United States v. Ross, 58 F.3d 154 (5th Cir. 1995)

Two drug dealers sold cocaine to an undercover agent. The agent did not have the correct change to pay the dealers, but they agreed to make the change among themselves. This evidence, alone, did not make the two dealers conspirators. The mere act of making change, albeit for an illegal transaction, does not provide proof beyond a reasonable doubt that the two were conspirators.

United States v. Flores-Chapa, 48 F.3d 156 (5th Cir. 1995)

The evidence was not sufficient to support the defendant’s drug conspiracy conviction. The only evidence linking the defendant to the conspiracy was his possession of a small amount of cocaine, a pager which linked him to other members of the conspiracy, and the unsupported testimony of agents who opined that someone other than the other conspirators was also involved.

United States v. Maltos, 985 F.2d 743 (5th Cir. 1992)

Mere presence and association is not sufficient to support a conspiracy conviction. The government may not prove up a conspiracy merely by presenting evidence placing the defendant in a climate of activity that reeks of something foul. Here, the evidence was insufficient.

United States v. Rosas-Fuentes, 970 F.2d 1379 (5th Cir. 1992)

No evidence supported the inference that the defendant controlled the vehicle in which marijuana was found or that he controlled the marijuana. There was no proof that the defendant even knew of the marijuana hidden in the gas tank. His possession conviction, therefore, was reversed. The government could not rely on a Pinkerton theory because there was no evidence that he knowingly entered into a conspiracy.

United States v. Menesses, 962 F.2d 420 (5th Cir. 1992)

Simply because one associates with conspirators does not mean that a jury can reasonably find that he is a member of the conspiracy. Here, the evidence did not support the inference that the defendant was involved in the conspiracy to distribute drugs. Juries must not be allowed to convict on mere suspicion and innuendo.

United States v. Sacerio, 952 F.2d 860 (5th Cir. 1992)

Defendant agreed to drive a car for a friend from Miami to New Orleans. He was stopped in Mississippi and, after consenting to a search of the car, two kilos of cocaine were discovered hidden in the car. In the meantime, defendant had requested a friend to come out and help him. When the room was searched where the defendant and his friend were staying, 1/2 gram of cocaine was found. The evidence did not support the defendant’s (or his friend’s) conviction for conspiracy to possess the cocaine in the car or possession of cocaine in the car. Although some of the circumstances are suspicious, mere suspicion cannot support a verdict of guilty. It is not enough that the defendant merely associated with those participating in a conspiracy, nor is it enough that the evidence “places the defendant in a climate of activity that reeks of something foul.”

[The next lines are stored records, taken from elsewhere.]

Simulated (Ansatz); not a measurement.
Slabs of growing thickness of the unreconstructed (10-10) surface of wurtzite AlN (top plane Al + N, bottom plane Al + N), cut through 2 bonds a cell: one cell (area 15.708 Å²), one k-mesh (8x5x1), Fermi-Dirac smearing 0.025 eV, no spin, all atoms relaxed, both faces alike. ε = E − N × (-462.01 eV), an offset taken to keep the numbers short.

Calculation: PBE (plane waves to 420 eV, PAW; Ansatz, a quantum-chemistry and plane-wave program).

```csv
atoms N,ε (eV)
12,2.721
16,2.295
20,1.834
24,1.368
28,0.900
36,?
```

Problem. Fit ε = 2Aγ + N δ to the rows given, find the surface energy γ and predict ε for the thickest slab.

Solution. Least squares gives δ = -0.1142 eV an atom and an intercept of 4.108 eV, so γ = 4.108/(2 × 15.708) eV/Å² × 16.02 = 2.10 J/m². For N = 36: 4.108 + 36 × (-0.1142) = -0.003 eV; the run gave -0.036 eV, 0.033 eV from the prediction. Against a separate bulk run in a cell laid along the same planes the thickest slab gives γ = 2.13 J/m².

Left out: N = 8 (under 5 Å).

United States v. Skillern, 947 F.2d 1268 (5th Cir. 1991)

The evidence did not support one of the defendant’s conspiracy convictions. In this case, the defendant associated with the conspirators, and another conspirator speculated that the defendant was involved. Another witness testified that the defendant and another were present at a particular transaction and stated that “they” did this and that, without specifying who was actually engaged in the transaction. This evidence did not support a conspiracy conviction.

United States v. Guerra-Marez, 928 F.2d 665 (5th Cir. 1991)

The evidence did not support defendant’s conspiracy conviction. The government relied on the fact that the defendant was related to another conspirator and had discussed a heroin deal with the supplier of the other conspirator. The evidence showed, however, that the defendant was not conspiring with the other conspirators charged in the indictment. In short, while the evidence showed that the defendant distributed drugs, the evidence did not show that this conduct was part of the conspiracy proved at trial.

United States v. Lewis, 902 F.2d 1176 (5th Cir. 1990)

The evidence was not sufficient to sustain one defendant’s conviction for conspiracy. The only evidence relating to this defendant was his relationship to an individual who was in possession of cocaine. The defendant’s mere presence at the scene where drugs were seized and the fact that he had a beeper, like the other defendant, was not sufficient to sustain his conviction for being a conspirator.

United States v. Villasenor, 894 F.2d 1422 (5th Cir. 1990)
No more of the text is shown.